‘Mary Magdalene.’

Australian exhibitors are optimistic about the prospects of Garth Davis’ Mary Magdalene, which Transmission Films will launch on Thursday on about 110 locations, after nifty debuts last weekend in Italy and Brazil.

Rooney Mara’s generally-acclaimed performance as the unsung 13th apostle combined with a fresh re-telling of the Biblical story and Davis’ soaring stocks after his feature directing debut Lion could well ensure a sizable turn-out.

Davis hosted six Q&A sessions in Sydney, Melbourne and Brisbane which generated $15,000 before advance screenings around Australia last weekend, revenues which will be included in the opening weekend total.

However some exhibitors are tempering expectations by saying the industry should not expect the release to resonate as widely as Lion, which grossed nearly $30 million.

Cinema Nova general manager Kristian Connelly is a fan of the film produced by See-Saw Films’ Emile Sherman and Iain Canning and Porchlight’s Liz Watts. “It’s an interesting depiction of the era, far removed from the Biblical sword-and-sandal epics; it’s almost ethereal,” he tells IF.

But Connelly adds, “It is a considerable departure from Lion so it’s unfair to put the same box office expectations upon it. Features that deal in religious themes have a mixed track record at the Australian box office. Mary Magdalene’s fortunes will be more apparent once the Easter weekend rolls around.”

Wallis Cinemas’ Bob Parr was happy with the previews at his circuit and he expects it will open well.

Scripted by Helen Edmundson and Philippa Goslett, the historical drama features Joaquin Phoenix as Jesus, Chiwetel Ejiofor as Peter and Tahar Rahim as Judas.

It began its global roll-out last weekend via Universal in several major markets including Italy, notching $US667,000 at 350 locations, and Brazil with $US375,000 at 369, ahead of Lion in both.

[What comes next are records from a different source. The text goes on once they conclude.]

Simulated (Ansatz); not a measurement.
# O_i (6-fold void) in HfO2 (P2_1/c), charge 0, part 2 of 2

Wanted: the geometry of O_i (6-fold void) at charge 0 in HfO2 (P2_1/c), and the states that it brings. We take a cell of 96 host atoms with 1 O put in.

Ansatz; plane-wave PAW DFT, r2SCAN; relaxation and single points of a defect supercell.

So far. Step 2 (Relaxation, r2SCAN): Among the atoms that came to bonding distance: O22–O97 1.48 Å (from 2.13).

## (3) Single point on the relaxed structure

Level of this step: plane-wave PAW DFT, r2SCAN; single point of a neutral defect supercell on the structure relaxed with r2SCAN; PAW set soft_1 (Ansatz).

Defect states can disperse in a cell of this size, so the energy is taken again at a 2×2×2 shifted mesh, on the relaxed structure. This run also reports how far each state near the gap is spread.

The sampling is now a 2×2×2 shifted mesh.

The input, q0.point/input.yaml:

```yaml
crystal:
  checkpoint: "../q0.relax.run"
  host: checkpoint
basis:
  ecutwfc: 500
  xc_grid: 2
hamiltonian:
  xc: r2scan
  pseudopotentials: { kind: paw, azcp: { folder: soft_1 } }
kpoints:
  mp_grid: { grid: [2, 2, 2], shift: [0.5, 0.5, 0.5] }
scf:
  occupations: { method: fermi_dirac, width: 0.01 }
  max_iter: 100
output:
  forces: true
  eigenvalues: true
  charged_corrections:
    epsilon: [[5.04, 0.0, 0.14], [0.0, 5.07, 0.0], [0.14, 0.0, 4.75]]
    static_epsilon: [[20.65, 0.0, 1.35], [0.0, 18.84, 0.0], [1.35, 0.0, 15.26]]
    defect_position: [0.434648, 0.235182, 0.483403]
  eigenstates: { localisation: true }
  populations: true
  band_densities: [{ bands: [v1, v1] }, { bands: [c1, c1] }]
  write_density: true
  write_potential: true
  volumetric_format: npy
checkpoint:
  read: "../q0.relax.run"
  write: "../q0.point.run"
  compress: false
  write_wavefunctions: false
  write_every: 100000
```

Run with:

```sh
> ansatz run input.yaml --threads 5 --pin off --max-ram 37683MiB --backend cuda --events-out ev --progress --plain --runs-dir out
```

The UK delivered £239,000 ($A434,000) at more than 400 cinemas. While that’s not a great figure it may have little or no bearing on the Australian performance given the production has a much higher profile here and in any case is not the kind of film that mature-aged cinemagoers rush out to see on the first weekend.

UK critics can be harsh but most were positive. Empire Online’s Dan Jolin welcomed the efforts to return Mary to her rightful place as the 13th disciple, revealing how she might really have lived: Hauling fish nets with her sisters on the shore of Galilee and resisting her father and brother’s attempts to marry her off with “such nonconformist vehemence they assume demons have infested her soul.”

Jolin also admired the film for liberating Magdalene from the ‘fallen woman’ cliché and Mara’s turn, but he did not find Phoenix convincing and thought the narrative loses focus during the crucial final act.

The Daily Telegraph’s Robbie Collin lauded the movie as thought-provoking, fantastically tasteful and an unexpectedly austere, solemn follow-up to Lion.

Although Collin said the film neither “breaks your heart nor grabs your throat,” he raved about Rahim’s portrayal of Judas as a “wide-eyed fanboy undergoing a crisis of faith, whose betrayal of his idol is framed as a desperate attempt to force his hand.”

The critic also praised the soundtrack, the last completed by Icelandic composer Jóhann Jóhannsson before his death last month, aged 48, co-written with the cellist Hildur Guðnadóttir.